Wait. I've just been informed this is not a duck. It's a quail.
Okay, I admit. When I first saw this
But I needed to say something to Bridgette to draw her attention to it before she stepped on it, and I wanted to be more specific than baby bird. So I said, "Awww! Bridgette look! A baby duck!"
Come on. It has cute little stripey-things.
For all I knew, it was a chipmunk. Or a zebra. Duck was a pretty good guess.
Anyway, we brought it inside with the intention of saving it somehow.
It was feisty, capering about in our hands and on our shirts. We put it in a small box, and it almost hopped out. We had to tape the flaps up to make it taller.
About this time, I realized none of this made sense. How did a mostly-ish developed duck get into our backyard, alone?

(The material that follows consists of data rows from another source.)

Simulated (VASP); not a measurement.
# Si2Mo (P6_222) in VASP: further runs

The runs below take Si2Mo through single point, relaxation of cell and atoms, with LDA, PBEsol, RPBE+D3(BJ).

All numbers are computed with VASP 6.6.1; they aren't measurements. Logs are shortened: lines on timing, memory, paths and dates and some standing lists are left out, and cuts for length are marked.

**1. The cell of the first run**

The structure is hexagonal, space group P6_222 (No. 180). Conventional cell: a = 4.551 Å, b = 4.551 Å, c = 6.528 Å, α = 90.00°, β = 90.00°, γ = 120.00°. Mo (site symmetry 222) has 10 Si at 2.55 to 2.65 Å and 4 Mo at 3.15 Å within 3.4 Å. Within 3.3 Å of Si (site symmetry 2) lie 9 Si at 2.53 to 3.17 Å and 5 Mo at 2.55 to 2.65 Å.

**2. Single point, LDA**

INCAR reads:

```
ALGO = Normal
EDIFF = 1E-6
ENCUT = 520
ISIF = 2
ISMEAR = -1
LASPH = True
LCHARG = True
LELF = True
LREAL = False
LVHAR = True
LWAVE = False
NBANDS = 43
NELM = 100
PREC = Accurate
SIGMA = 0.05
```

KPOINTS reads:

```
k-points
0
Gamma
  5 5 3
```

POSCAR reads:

Also, I knew earlier in the day there had been something interesting out in the backyard because our smaller dog, Piper, had been hunting. She gets this manic look in her eye when she's preying on mobile creatures. She concentrates and moves lithely with tremendous speed in a crouched position. We've seen it before.
So then I thought, If this duck was just sitting there, perhaps there are other sitting ducks?
We went to search, and sure enough, we heard the peeping.
This was when I posted a picture (see above) on FB and begged for immediate assistance from anyone I know who knows more about
Ends up that's probably everyone.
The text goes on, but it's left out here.